Offrande au Saint Sacrement

Gaston LITAIZE (1909-1991)

Scherzo (1932)
Lied (1934)
Epiphanie

Guy ROPARTZ (1864-1955)

Prélude funèbre (1896)
Louis VIERNE (1870-1937)

Three Improvisations

Marcel DUPRE (1886-1971)

Evocation (1941)
Colin Walsh (organ of Lincoln Cathedral)
Recorded at Lincoln Cathedral 1 - 4 September 2003. DDD
GUILD GMCD 7278 [77.22]


Guild records have released an exceptionally fine recording of French organ music which embraces three generations of composers. This spans a period of some seventy years, ranging mainly from the late-romanticism of the early 1900s to the very different sound-world of the 1960s.

Guy Ropartz and Louis Vierne, were both pupils of César Franck. Marcel Dupré was a protégé of Vierne. Jean Langlais, Gaston Litaize and Olivier Messiaen were pupils of Dupré and all three entered Dupré’s Organ Class at the Paris Conservatoire in 1927. As fate would have it, they all died within the space of a few months, in 1991-92. By this time Messiaen had achieved word-wide recognition and Langlais was gaining acclaim as the successor of Franck and Tournemire at the Basilica of Sainte-Clotilde.

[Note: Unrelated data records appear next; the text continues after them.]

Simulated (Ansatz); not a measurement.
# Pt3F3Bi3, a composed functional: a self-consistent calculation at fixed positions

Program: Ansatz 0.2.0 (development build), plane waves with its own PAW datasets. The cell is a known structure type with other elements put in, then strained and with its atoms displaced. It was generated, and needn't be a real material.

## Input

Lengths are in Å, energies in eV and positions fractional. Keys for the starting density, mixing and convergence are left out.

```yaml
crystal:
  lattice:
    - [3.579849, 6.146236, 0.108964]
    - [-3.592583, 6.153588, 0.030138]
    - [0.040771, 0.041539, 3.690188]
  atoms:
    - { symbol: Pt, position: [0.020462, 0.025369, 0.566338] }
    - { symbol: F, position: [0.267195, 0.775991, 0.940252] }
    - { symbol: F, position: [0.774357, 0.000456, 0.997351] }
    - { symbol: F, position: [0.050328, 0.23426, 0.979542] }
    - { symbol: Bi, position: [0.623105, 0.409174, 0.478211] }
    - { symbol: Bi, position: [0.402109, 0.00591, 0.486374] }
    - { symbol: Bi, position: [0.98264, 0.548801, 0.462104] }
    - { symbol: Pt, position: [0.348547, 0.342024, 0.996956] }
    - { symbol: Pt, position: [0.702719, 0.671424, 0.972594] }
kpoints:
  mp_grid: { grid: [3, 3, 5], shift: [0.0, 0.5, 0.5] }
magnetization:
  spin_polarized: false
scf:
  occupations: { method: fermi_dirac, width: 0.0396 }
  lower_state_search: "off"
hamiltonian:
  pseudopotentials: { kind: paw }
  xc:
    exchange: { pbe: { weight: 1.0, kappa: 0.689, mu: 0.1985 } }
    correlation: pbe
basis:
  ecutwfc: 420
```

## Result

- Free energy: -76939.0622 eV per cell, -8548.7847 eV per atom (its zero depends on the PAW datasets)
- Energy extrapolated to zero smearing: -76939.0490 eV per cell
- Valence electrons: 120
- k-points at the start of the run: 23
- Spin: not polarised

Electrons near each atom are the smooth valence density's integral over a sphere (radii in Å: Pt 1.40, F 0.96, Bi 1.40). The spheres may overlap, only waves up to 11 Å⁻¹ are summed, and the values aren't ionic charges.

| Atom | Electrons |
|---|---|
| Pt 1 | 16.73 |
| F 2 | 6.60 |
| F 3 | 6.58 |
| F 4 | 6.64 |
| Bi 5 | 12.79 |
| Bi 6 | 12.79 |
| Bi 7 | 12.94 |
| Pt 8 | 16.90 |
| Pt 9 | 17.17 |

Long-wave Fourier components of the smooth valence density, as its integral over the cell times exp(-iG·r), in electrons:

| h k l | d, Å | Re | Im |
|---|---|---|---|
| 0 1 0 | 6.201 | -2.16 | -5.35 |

Langlais and Litaize were both blind (as was Vierne) and they both benefited from the inspiring musical education provided by the Institut des Jeunes Aveugles in Paris. After his studies with Dupré, Langlais joined the Composition Class of Paul Dukas, who told him that he was "a born composer."

The Suite Brève (1947) was one of the first works which Langlais published as Organiste du Grande Orgue de la Basilique Ste Clotilde, soon after his appointment late in 1945. The freshness and individuality of the music won many friends in France and America but provoked a more negative reaction from conservative British church circles. Langlais’s chant-based Incantation pour un jour Saint (1949) was inspired by the ancient liturgy of the Easter Vigil, which marks the first celebration of the resurrection of Christ during the night preceding Easter Sunday.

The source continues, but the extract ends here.